PM António Costa has been accused of rank hypocrisy over comments he made at a political rally in Matosinhos over the weekend.
The 60-year-old secretary-general of the PS Socialist Party has been indefatigable in supporting candidates for the upcoming elections. His hectic schedule has seen him delivering rabble-rousing speeches the length and breadth of the country – but the fervour to curry favour among the electorate seems to have dimmed his memory.
On Sunday he accused energy company GALP of “total social insensitivity” for closing down its refinery in Matosinhos.
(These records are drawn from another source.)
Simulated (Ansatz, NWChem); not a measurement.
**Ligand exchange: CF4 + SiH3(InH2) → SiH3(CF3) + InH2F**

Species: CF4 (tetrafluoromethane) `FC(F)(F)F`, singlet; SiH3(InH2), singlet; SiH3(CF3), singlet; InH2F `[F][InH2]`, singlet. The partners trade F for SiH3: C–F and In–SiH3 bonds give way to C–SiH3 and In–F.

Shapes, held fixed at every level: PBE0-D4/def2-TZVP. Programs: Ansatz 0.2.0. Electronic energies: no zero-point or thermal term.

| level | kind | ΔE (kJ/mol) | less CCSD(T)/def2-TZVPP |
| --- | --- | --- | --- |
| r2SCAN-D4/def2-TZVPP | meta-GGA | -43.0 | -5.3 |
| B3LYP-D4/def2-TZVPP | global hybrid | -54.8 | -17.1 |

“I have no fear in saying: the process by GALP in Matosinhos is an example of everything that should not be done by a company that is responsible. It is difficult to imagine so much nonsense, no much stupidity, so much irresponsibility, such lack of solidarity …Whoever behaves in this way has to be given a lesson as an example to other companies,” he thundered.
The trouble with all the finger-wagging and righteous harping is that Mr Costa neatly sidestepped the fact that the government had a shareholding in the refinery, and could easily have done something to alter the course of Galp’s devastating actions.
As jornal i explains, in May “António Costa didn’t heap such criticism on the closure”. He actually described it as “an enormous gain for the reduction of emissions” – as well admittedly as “an enormous problem due to the necessity of guaranteeing employment for everyone working there”.
According to Jerónimo de Sousa, the PCP leader, Mr Costa’s government not only COULD have stepped into the situation, it point-blank refused to do so.
“In July last year, the PS vetoed our proposal to block collective dismissals at GALP, and never backed the measures we proposed to stop the closure of the refinery”, he told a party rally in Olhão.
In short – as almost every political opponent has stressed – António Costa displayed the kind of tinpot hypocrisy that has become so characteristic of today’s political leaders.
Historian Raquel Varela tells Jornal i that in her opinion, the PM has flagrantly “discredited politics”.
His comments were “deeply opportunistic” in that he had every chance to act, but did not act – and then tried pointing the finger in order to insinuate himself into the camp of a disillusioned workforce.
“Costa made these declarations because he was in Matosinhos, certainly in front of some people who had lost their jobs at the refinery”, she explains. “If he had been in Lisbon, in front of environmentalists, he would have said the refinery was closed for issues of energetic transition…”
As the paper concedes: António Costa is so heavily under fire right now “he cannot lift his head. Bullets are coming from every direction. The left as much as the right have reacted furiously to his declarations” as well as the 1,600 workers “who in vain called on the government to intercede”.
Indeed, workers have described themselves as “stupified” by the PM’s commentary.
As for GALP – and the threat of that ‘exemplary lesson’ coming its way – the company hasn’t raised a murmur.